- Fresh data from the Office for National Statistics has shown that UK industrial output grew at its fastest rate for 6 months in March, rising by 0.5% from March. Manufacturing output also rose by 0.4% in March and February’s growth was adjusted upwards to 0.5%. Chris Williamson, Chief Economist at Markit, said that “the overall picture in fact remains one of a manufacturing economy that is struggling to expand in the face of the stronger pound and heightened business uncertainty.” Meanwhile, Howard Archer from IHS Global Insight commented that “now that the general election is out of the way and political uncertainty is less of a factor, the prospects for manufacturers seem pretty healthy on the domestic demand front, especially for consumer goods”.
- The National Institute of Economic and Social Research has estimated that UK GDP growth picked up in April and accelerated to 0.4% for the 3 month period ended 30th April, which compares to the disappointing 0.3% that was recorded for the first quarter. In a statement, the thinktank commented, “we expect the slight softening of GDP growth experienced in the first quarter of this year to be temporary and forecast the UK economy will expand by 2.5 percent for the year as a whole”.

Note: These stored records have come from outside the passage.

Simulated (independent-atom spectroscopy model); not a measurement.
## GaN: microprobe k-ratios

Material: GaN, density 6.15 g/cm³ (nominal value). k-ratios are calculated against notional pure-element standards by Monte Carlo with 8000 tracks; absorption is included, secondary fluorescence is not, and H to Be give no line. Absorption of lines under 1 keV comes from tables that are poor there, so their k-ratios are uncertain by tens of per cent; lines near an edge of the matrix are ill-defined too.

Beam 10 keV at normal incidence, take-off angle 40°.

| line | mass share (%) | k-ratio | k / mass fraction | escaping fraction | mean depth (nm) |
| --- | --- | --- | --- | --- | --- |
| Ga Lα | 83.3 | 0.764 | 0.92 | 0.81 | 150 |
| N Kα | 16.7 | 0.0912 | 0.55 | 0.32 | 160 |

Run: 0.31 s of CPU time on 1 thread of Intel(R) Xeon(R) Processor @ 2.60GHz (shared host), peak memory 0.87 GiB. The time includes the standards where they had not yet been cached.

- The FTSE 100 fell by 96.22 points to 6,933.63 points; the FTSE 250 tumbled 181.08 points to 17,689.56; the FTSE All Share declined by 48.96 points to 3,755.52 points; and the FTSE AIM All Share finished the day up by 2.26 points at 756.94 points.
Easyjet (EZJ) saw revenues for the 6 months ended 31st March rise by 3.8% due to better capacity usage and improved load factors. Pre-tax profits were £7 million, a major turnaround from last year’s loss of £53 million. Shares in the airline dropped by 179p to 1,654p, but Richard Hunter, Head of Equities at Hargreaves Lansdown, said that “given that the shares have risen 19% over the last six months alone, as compared to a 6% hike for the wider FTSE100, there may also be an element of profit taking in today’s share price nosedive. It remains to be seen whether the current market consensus of the shares as a strong buy will equally be disturbed”.
Data services provider Experian (EXPN) reported a positive end to its financial year ended 31st March as it returned to organic revenue growth in the final quarter. The company has been working to reposition its North American consumer offerings over the period and management said that there were encouraging signs that traction was being achieved. Total revenues were broadly flat at $4.8 billion (£3 billion) and were negatively effected by adverse foreign currency movements. The shares rose by 37p to 1,214p.
Wireless equipment and software developer Anite (AIE) said that strong trading in the fourth quarter means that results for its financial year ended 30th April will meet expectations. Both the Device and Network Testing divisions performed well, with the Network arm strengthened by the acquisition of Xceed Data Analytics in October. CEO Christopher Humphrey’s commented that “we saw continued momentum in the second half resulting in a good full year result. The business performed well notwithstanding a typically mixed market backdrop”. The shares grew by 6.75p to 91.5p.
Satellite data specialist Avanti Communications (AVN) recorded a 26% increase in revenues for the 9 months ended 31st March as the firm earned $48.9 million (£31.1 million) during the period. The company also moved into positive EBITDA territory in the third quarter, partially offsetting losses recorded earlier in the financial year. Management said that current trading is good and that there are significant opportunities for growth in the pipeline for 2016 and beyond. Avanti Communication shares climbed by 4.5p to 235p.
Wednesday’s news today
SAB Miller (SAB), Compass Group (CPG) and Galliford Try (GFRD) are among the firms that will publish results and statements tomorrow.
Unemployment and inflation figures for the UK will be posted, as will US retail data and German GDP news.
Quote of the day
“Successful investing is anticipating the anticipations of others.”